The moment fans of Westbrook’s world famous ice disk have been waiting for is here: The disk appears to be reforming.

Westbrook officials shared a photo Tuesday on Facebook of a thin disk of ice floating on the blue water of the Presumpscot River.

Back in January 2019, a previous ice disk captured worldwide attention during a two-week spin in the river. That disk was about 100 yards wide and rotated counterclockwise on the surface of the river. Its presence drew crowds of people to the city. At one point, a New Jersey man with a history of staging public stunts caused outrage when he carved a peace sign into the disk. 

The phenomenon is believed to result from a combination of current and a vortex beneath the ice, the result of a column of cold water sinking to the bottom of the river at the center of the circle. As the ice sheets spin, they are shaped by the surrounding ice into perfectly symmetrical circles. Ice disks rarely spin in high-profile locations like downtown Westbrook, and they usually aren’t so large.

The 2019 disk-peepers were a boon for Westbrook businesses during the slow winter season. Local businesses served up coffee, meals and special cocktails to people who drove hundreds of miles to see the natural phenomenon. The Westbrook House of Pizza created an Ice Disk pizza with Alfredo sauce, while Roots Cafe baked up a special cupcake topped with a sugar cookie disk and white buttercream frosting. Disk-peepers sipped on Ice Disk cosmos at Legends Rest Taproom and floating lime disk margaritas at Fajita Grill.

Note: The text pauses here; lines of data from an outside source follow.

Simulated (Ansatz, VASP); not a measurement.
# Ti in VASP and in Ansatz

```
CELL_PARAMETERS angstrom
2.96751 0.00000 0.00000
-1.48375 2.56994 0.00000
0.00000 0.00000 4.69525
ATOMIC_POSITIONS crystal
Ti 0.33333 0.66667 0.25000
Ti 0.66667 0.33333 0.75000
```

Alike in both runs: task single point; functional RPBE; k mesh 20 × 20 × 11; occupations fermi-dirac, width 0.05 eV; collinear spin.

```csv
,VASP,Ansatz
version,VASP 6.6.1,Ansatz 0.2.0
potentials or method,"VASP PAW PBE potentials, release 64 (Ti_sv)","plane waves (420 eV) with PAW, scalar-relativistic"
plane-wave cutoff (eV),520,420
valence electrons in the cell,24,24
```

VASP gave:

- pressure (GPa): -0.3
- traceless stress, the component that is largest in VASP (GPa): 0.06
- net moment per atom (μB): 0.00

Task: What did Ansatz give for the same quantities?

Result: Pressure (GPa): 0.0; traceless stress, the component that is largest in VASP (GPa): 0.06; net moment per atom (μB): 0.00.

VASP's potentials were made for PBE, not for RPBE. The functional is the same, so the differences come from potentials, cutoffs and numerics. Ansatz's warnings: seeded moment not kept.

Lisa Willey and Bob Critchfield of Casco take in the view of the Westbrook ice disk Tuesday from atop a parking garage. The couple learned of the disk’s reformation from a friend and said they were in the car 10 minutes later to see it for themselves and take photos. Ben McCanna/Staff Photographer

The disk attracted worldwide media attention with reports by the BBC, U.S. television networks, The Boston Globe, The Washington Post and The New York Times, among others.

The 2019 ice disk stopped turning when the air temperature dipped into the single digits and it stuck to surrounding ice. The disk shrank as warmer temperatures and rain arrived. A webcam mounted on a nearby building at the request of Brown University allowed researchers to document the ice disk in its dormant state.

Rotating ice disks have been reported in the U.S. since at least 1895, when Scientific American published a short submission from a Bedford, New York, man who spotted a disk lazily turning in the Mianus River near that town. Spinning disks of varying size appear periodically during winter months in colder climates in North America and Europe, and have been the subject of speculation for years, appearing in rivers and streams but never lakes or ponds.